What better way to round off a gut-bustingly enormous (vegan) roast dinner with all the trimmings, than a huge slice of boozy steamed fruit pudding with lashings of custard
or and brandy ‘butter’? Why do we do it?! Well, because it’s a great British tradition of course, and Christmas dinner just wouldn’t be the same without it.
‘Stir Up Sunday’ is fast approaching, and if this is your first vegan Christmas and you thought you might miss out on all the fun – no need! This vegan pudding is every bit as rich, moist and Christmassy as the non-vegan original version – I bet you won’t be able to tell the difference.
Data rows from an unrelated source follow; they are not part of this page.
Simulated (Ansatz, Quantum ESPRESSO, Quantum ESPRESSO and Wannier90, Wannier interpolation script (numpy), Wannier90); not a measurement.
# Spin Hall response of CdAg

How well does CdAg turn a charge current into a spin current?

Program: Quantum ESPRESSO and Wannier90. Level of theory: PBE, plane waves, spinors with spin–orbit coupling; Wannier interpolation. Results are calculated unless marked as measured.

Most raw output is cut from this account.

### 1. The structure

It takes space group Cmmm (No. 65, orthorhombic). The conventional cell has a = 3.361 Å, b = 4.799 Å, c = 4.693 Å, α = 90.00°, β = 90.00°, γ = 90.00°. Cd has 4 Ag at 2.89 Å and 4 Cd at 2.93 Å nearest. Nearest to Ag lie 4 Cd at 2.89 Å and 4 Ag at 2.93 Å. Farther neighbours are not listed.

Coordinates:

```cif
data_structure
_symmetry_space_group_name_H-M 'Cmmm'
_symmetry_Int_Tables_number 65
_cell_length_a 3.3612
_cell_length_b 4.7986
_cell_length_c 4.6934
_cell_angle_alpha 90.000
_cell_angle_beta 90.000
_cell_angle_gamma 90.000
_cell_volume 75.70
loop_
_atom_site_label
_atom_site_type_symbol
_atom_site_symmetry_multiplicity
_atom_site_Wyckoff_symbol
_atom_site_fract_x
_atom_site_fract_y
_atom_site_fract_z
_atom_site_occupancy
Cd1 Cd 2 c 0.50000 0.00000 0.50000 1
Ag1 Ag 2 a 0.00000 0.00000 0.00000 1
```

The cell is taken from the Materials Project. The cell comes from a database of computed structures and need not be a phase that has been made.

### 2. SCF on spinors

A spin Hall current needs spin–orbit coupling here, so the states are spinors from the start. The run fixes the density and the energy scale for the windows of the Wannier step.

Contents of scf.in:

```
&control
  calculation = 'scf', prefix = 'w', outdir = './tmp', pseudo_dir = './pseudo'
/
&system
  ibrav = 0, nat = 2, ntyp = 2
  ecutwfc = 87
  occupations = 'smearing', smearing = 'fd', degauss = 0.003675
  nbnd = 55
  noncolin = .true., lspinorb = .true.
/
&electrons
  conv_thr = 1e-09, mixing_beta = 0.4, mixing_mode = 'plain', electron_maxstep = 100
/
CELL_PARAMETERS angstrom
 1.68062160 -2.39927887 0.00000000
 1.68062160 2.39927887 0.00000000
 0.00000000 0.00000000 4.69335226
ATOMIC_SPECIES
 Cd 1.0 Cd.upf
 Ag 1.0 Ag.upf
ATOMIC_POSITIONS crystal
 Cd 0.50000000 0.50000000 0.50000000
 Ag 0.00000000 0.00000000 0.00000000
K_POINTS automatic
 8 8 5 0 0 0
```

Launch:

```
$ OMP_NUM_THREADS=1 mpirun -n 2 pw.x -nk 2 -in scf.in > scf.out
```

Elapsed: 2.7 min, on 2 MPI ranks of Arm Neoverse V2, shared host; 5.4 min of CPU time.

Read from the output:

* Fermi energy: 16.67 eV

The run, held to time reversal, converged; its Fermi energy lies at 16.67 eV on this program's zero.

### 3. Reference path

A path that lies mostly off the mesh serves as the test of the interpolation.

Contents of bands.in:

Here’s a quick video showing all my vegan Christmas recipes here on The Veg Space – and you can browse them all by clicking here too.
For my American readers who are probably totally baffled by now, this pudding is a very traditional part of a British Christmas meal. Stir Up Sunday is the last Sunday before Advent, and the day on which these puddings are made, with each family member taking a turn to stir the mixture whilst making a wish for the year ahead. What will yours be?!
And the traditions continue on the big day itself… the pudding should be brought to the table in flames, which is done by pouring over warmed brandy, then setting a match to it. (Please be careful!!).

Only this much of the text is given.